MADRID (AFP) — Three Spanish road haulage associations on Monday temporarily suspended an indefinite strike over soaring fuel costs that have caused traffic chaos and food distribution problems.
Spanish truckers were just the latest in a series of lorry drivers Europe-wide to strike or stage go-slow protest to highlight the escalating cost of fuel.
In a statement, Antid, Confedetrans and Fenadismer said the move was intended to avoid causing further damages to the "beat up" sector, but they did not ruled out future protest action.
"The government has managed to block the bloody wound which this sector faces but it has not cured it and sooner or later it will open up again," Fenadismer president Julio Villascusa told public radio RNE.
There is now only one one truck drivers' association, the "Platform for the Defence of the Transport Sector", still on strike.
The association, which says it represents 40,000 to 50,000 truckers, confirmed its strike at a meeting late Monday, calling for "an urgent solution to the serious crisis that our sector is suffering and which is leading to disappearance of thousands of jobs."

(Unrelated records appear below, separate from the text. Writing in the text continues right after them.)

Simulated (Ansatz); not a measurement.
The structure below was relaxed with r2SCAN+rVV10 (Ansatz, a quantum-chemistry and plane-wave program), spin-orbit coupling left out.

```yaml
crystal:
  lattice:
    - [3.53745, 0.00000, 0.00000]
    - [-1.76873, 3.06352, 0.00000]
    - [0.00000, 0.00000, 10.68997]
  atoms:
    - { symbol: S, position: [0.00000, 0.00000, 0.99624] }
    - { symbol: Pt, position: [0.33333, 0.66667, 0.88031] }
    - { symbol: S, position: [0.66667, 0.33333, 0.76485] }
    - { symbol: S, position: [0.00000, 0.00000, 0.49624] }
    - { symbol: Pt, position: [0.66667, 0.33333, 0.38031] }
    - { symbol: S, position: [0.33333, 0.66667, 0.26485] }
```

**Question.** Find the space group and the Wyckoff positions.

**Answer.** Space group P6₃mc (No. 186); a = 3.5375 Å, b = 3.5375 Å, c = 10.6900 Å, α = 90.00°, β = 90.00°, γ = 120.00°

It had urged its members to drive into Madrid on Monday to protest the government's failure to meet its demands.
Several hundred truckers answered the call but their trucks were prevented by police from entering the Spanish capital.
Last week, Prime Minister Jose Luis Rodriguez Zapatero's government signed a deal with non-striking road hauliers, representing 88 percent of the industry, on tax relief and other measures to ease the impact of the fuel costs.
But the government has refused to set up a minimum, guaranteed rate for haulage services as demanded by the striking truckers.
The truckers' indefinite strike, accompanying go-slow and picketed barricades, began on June 7. A truck driver was run over and killed by a van three days later as he manned a picket line in the southern city of Granada.
Traffic began to return to normal on Thursday after police cleared picket lines and barricades.